Encoder

dl_model_transformer_encoder.png
Quelle: Paper - Attention Is All You Need

The Encoder Block is a fundamental component of the Transformer model, which is widely used in natural language processing tasks such as machine translation, text summarization, and sentiment analysis. The Transformer model is based on the Encoder-Decoder architecture, where the encoder block plays a crucial role in understanding and representing input data.

The Encoder Block consists of two main parts: a self-attention mechanism (Attention > Multi-Head Attention) and a feed-forward neural network. Each part is followed by a layer normalization process and residual connections for optimization.

  1. Self-Attention Mechanism: This part of the encoder block helps the model to understand the context of each word in a sentence by assigning attention scores to all words. It calculates these scores based on how much focus should be placed on other words to understand a particular word in the sentence.

  2. Feed-forward Neural Network: After the self-attention mechanism, the output goes through this fully connected neural network. The same feed-forward network is used for each position separately and identically, which allows parallelization during training.

The input data to an Encoder Block is first embedded into vectors. These vectors are then passed through multiple layers (often known as 'stacks') of these Encoder Blocks. Each layer captures different levels of abstraction in the data, which helps in better understanding and representation of complex patterns within it.

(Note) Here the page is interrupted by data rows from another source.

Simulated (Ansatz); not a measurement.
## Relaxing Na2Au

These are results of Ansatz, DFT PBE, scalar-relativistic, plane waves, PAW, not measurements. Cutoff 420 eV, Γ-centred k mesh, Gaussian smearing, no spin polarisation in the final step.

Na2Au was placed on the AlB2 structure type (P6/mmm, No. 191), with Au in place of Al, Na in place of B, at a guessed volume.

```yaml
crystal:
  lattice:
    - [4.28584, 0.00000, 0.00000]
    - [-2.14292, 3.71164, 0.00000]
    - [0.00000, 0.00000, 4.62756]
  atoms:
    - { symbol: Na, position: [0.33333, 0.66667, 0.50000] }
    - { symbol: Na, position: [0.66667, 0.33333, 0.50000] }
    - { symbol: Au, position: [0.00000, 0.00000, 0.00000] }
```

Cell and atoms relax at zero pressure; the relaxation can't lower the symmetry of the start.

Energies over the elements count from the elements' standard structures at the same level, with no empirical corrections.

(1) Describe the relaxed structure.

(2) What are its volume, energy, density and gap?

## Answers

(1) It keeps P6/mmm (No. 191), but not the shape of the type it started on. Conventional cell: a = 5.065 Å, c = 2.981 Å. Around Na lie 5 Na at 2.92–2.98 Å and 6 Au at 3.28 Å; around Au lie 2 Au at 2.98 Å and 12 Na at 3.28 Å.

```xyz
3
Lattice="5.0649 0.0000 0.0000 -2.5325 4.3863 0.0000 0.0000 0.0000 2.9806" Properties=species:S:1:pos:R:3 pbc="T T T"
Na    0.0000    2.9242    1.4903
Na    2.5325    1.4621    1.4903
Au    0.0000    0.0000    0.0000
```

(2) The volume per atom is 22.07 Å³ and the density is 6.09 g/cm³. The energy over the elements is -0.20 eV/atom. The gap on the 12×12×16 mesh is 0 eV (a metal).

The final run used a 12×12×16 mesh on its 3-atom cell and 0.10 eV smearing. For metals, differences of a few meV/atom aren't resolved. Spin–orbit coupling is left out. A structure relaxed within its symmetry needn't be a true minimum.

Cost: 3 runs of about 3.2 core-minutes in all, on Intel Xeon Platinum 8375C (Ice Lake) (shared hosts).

All encoder blocks are identical, but do not share weights with each other. The output from one block acts as input to the next one, creating multiple levels of encoding that allow for more complex relationships between words or parts of speech to be captured.

Encoder Only Models

Some Transformer models, such as BERT (Bidirectional Encoder Representations from Transformers) utilize only the encoder part of the architecture. These models are often used for tasks like text classification, sentiment analysis, and named entity recognition.

In these cases, the encoder blocks process the input data and generate a representation that captures the context of each word in the input. This representation is then passed to a final output layer for prediction.

BERT uses multiple encoder blocks to understand the context from both left and right (bidirectional understanding) of a word in a sentence. It has been pre-trained on two tasks: masked language model and next sentence prediction.